Took accounting classes in college, and I agree, it isn't that hard to do a simple company's books. They KEY though, it is to get all the information in the right places, correctly notated in the right entry position, and easy for your tax preparer to manipulate if needed. As I said before I did keep my books by hand, but there just isn't any reason (to me) to it anymore. A General Ledger by hand, a trial balance sheet, then a balance sheet by hand, monthly status reports by hand, etc. can really chew up some time. Then you have to input your results into another program to print them out as well.
On a properly set up bookkeeping program, this takes just minutes for everything.

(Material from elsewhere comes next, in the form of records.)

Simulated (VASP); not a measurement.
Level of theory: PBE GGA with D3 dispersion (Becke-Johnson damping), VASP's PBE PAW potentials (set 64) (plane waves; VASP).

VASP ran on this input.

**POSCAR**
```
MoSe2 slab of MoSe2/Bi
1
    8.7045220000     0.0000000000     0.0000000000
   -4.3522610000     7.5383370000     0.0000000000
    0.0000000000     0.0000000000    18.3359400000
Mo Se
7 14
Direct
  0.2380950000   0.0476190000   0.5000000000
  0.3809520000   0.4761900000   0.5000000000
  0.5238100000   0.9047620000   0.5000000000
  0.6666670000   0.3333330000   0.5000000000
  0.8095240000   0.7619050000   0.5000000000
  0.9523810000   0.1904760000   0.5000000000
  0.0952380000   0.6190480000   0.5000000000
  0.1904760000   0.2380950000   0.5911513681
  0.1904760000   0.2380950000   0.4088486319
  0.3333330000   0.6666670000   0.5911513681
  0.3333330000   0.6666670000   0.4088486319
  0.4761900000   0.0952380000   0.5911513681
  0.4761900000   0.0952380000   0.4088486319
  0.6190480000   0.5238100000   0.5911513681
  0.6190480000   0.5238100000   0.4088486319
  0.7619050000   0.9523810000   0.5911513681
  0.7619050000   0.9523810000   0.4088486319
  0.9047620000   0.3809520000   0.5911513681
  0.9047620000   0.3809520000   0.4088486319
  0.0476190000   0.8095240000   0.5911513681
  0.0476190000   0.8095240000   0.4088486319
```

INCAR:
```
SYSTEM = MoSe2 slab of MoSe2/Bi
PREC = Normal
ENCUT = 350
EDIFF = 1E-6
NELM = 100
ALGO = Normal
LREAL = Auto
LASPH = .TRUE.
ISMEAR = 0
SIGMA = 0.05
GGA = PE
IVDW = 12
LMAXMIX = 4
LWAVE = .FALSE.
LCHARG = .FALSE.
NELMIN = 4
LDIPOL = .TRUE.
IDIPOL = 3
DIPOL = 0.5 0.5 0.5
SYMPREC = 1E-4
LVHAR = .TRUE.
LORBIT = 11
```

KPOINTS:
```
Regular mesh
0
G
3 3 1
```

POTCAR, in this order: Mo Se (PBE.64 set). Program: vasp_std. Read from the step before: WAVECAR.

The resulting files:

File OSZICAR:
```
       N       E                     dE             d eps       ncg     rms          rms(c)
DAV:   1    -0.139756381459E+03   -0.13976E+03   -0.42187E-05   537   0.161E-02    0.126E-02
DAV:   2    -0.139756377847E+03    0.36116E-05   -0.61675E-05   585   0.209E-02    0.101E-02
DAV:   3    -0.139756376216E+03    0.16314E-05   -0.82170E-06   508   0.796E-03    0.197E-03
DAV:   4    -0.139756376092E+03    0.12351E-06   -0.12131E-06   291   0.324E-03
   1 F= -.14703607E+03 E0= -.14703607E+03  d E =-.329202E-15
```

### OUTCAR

My Accountant charges flat fees for certain reports, and for different types of reports. However, phone calls are different. She charges $125 an hour for good phone, and a half hour is $65. Around here, that is about par unless you find someone that is looking for bookkeeping work or is just getting started.
The advantage of presenting my data in a recognized data format to my tax person is that she can review my procedures for anomalies and for errors. She considers this part of her tax data review chores and is computed into the flat fee she charges for my tax returns. She will not review any data entered on long green spreadsheets for free, and if she doesn't review the data she will use the account summaries as presented for tax preparation. It is so easy for her to review on the computer she goes through it quickly. Hence, no charge.
The other aspect is that she is able to directly import my data into her tax preparation program (she used Peachtree or Intuit products) and that saves her the input time. The two programs I am looking at allow for "an accountant review" in which she can change/manipulate/ correct entries as needed from her software (in other words, it's not a totally proprietary format) to do tax forecasting analysis.
As simple as my current bookkeeping needs are at this time, I don't think it should be necessary to call anyone for a simple set up. I previously used Quicken 4 after deciding to move my books to computer, but that was in the early 90's. It was wonderful. I will never go back to the old green ledger, nor will I go back to designing spreadsheets and doing cell references, and learning how to write cell formulas to generate simple reports. I have spent too many hours figuring out "cannot resolve circular differences" messages when designing my estimating spreadsheets for projects.

I think that's really the key. If it is simple and easy to use, it won't be a chore.

But... if I am reading it right Lee, it is really strongly geared towards home users to manage home expenses, personal investment portfolios, etc. It gets good reviews.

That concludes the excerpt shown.